Stormwater Upgrades Aim to Protect Roanoke Streets from Floods

The goal is preventing floods before they occur

ROANOKE, VA – When heavy rain hits Roanoke, these streets don’t just flood — they vanish. Campbell Avenue. Salem Avenue. First Street. Underwater and overwhelmed.

“When we do see flooding in downtown, often this is the first place we see it,” Stormwater Utility Manager Ian Shaw said.

That’s exactly why a long-awaited fix is finally in motion — to stop the flooding before it starts.

“If we get a whole lot of rain fast, the pipes get overwhelmed,” Shaw said. “So we’re really just looking at ways we can improve the flow both through downtown, try to divert some of the flow around downtown, and try to get some attention upstream as well.”

The nearly $2.7 million investment is digging deep beneath downtown to keep future floods from swallowing the streets.

“It’s really one of several projects we’re looking at implementing over the next few years, with this being the starting point — where we’re seeing the most frequent flooding,” Shaw said.

The project focuses on replacing and enlarging old storm pipes, giving rainwater more room to flow and less chance to flood.

“Right here, we’re taking a bottleneck out of this system,” Shaw said. “We’ve got a bunch of pipes coming together at weird angles, so we’re straightening those out.”

While construction tackles major fixes underground, keeping those pipes clear and working starts on the surface — long before the rain ever falls.

“We try to get to that before we have an issue,” Cyndi Sledd, the City’s Stormwater Maintenance Supervisor, said.

That’s where Sledd and her team come in — inspecting, clearing and staying ahead of trouble before the first drop hits the ground.

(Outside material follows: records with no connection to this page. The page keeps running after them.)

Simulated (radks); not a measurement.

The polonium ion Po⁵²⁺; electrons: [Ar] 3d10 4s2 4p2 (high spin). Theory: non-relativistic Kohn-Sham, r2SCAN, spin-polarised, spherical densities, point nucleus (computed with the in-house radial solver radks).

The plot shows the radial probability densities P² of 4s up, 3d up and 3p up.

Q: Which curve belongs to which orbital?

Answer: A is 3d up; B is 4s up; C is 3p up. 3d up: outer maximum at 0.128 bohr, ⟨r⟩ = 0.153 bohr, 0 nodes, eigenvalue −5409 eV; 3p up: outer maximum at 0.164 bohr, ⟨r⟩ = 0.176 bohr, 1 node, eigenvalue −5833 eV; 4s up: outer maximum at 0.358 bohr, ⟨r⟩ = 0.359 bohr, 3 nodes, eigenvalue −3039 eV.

“A little robotic camera we put down in the lines — it goes through the line and tells us any defects we may have,” she said.

They monitor the areas that cause the most trouble and head there first.

“There’s no one particular place,” Sledd said. “Those are the ones we address the most — right before a storm, during a storm and, of course, after the storm.”

With prevention above ground and new infrastructure below, the city hopes Roanokers will see a real difference once the first phase of the project wraps up this fall.